On February 16, 2016, the Consumer Financial Protection Bureau (CFPB) issued a Consent Order relating to certain “deceptive” acts and practices of Dwolla, Inc., an Iowa based payment processor (Dwolla). Dwolla operates a software platform that enables “real time” funds transfers through a digital network that connects banks and credit unions. According to the CFPB, Dwolla had more than 650,000 users and transferred as much as $5 million a day as of May, 2015. The CFPB alleged that Dwolla collected sensitive personal information, including the consumer’s name, address, date of birth, telephone number, and social security numbers but committed “deceptive” data security practices when it represented that its processes were “safe and secure.” The CFPB examined Dwolla’s processes to determine if these representations were accurate and ended up assessing civil money penalties against Dwolla for failing to implement reasonable data security standards to protect consumer’s personal information.

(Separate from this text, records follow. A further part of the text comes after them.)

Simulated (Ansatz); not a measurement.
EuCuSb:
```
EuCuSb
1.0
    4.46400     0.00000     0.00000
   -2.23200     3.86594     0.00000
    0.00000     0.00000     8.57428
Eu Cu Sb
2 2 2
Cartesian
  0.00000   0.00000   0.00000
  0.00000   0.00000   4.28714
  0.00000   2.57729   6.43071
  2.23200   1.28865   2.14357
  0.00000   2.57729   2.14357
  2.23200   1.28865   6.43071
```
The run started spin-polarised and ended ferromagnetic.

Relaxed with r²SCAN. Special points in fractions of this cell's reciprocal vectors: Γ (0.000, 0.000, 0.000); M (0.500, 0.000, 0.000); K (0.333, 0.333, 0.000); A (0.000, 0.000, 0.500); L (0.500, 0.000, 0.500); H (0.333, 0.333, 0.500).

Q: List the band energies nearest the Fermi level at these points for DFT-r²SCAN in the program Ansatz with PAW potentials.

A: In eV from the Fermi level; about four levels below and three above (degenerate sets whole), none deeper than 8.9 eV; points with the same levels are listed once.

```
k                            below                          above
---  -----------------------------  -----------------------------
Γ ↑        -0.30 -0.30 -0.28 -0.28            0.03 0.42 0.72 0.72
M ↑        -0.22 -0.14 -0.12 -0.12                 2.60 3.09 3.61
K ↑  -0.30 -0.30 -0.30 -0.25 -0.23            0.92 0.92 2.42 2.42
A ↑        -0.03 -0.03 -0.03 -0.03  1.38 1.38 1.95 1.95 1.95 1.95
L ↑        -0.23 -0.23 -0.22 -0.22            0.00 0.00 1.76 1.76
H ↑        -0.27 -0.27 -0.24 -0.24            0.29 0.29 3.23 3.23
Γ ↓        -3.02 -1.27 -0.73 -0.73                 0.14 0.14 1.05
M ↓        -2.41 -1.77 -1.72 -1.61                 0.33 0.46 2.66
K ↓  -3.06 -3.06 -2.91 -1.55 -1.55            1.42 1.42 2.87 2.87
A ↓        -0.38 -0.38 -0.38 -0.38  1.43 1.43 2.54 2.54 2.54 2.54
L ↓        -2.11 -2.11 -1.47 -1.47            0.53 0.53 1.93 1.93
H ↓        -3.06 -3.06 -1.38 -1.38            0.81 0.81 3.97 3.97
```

The CFPB’s enforcement action against Dwolla is noteworthy because the CFPB did not wait until there was actual consumer harm before they took enforcement action. The main takeaway here is that companies should be wary of making any representations regarding its data security practices if a company has not put into place, at minimum, a written data security program that adequately protects sensitive consumer information.

Basis for CFPB Jurisdiction over Data Security?
Although not stated in the Consent Order, we believe the CFPB asserted jurisdiction over Dwolla as a “service provider” to a financial institution regulated by the CFPB under the Consumer Financial Protection Act (CFPA). In 2015, Dwolla entered into an agreement with BBVA Compass, a bank with 2.9 billion in assets, to provide payment processing to BBVA Compass’s customers. Dwolla also holds itself out to other financial institutions as a partner in providing faster money transfers. By doing so, Dwolla provided a material service to a financial institution that provides financial services to consumers, and meets the definition of a “service provider” under the CFPA, which explicitly includes “any person [that] processes transactions relating to a consumer financial product or service.”

The CFPB has previously taken action against payment processors on similar grounds and has signaled that the CFPB has regulatory interest in the electronic payment system which has been rapidly changing in response to new technologies and innovations. Speaking before The Clearing House, which is one of the largest operators of the automated clearing house, in November 2014, CFPB Director Richard Cordray stated that the CFPB is concerned with the possibility of misuse/abuse and consumer harm resulting from unauthorized transactions, cyber threats and issues surrounding funds availability with the electronic payment system. In July 2015, the CFPB also published an outline of nine Consumer Protection Principles that the CFPB would like to have considered and incorporated into the emerging new payment systems in order to ensure that these systems are secure, transparent, accessible and affordable to consumers.

No Finding of Consumer Harm and No Data Breach
The CFPB did not allege that there was an actual data breach or consumer harm resulting from Dwolla’s actions. This may be the reason why the CFPB only fined Dwolla $100,000, which is a relatively modest fine. Instead, the CFPB identified “deceptive” acts and practices relating to false representations that Dwolla is alleged to have made regarding its data security practices. An act or practice is deceptive under the CFPA if (1) there is a misrepresentation or omission of information that is likely to mislead consumers acting reasonably under the circumstances, and (2) that information is material to consumers. In this instance, the CFPB found that Dwolla’s representations were “material to consumers” because the representations were likely to affect a consumer’s choice or conduct regarding whether to become a member of Dwolla’s network.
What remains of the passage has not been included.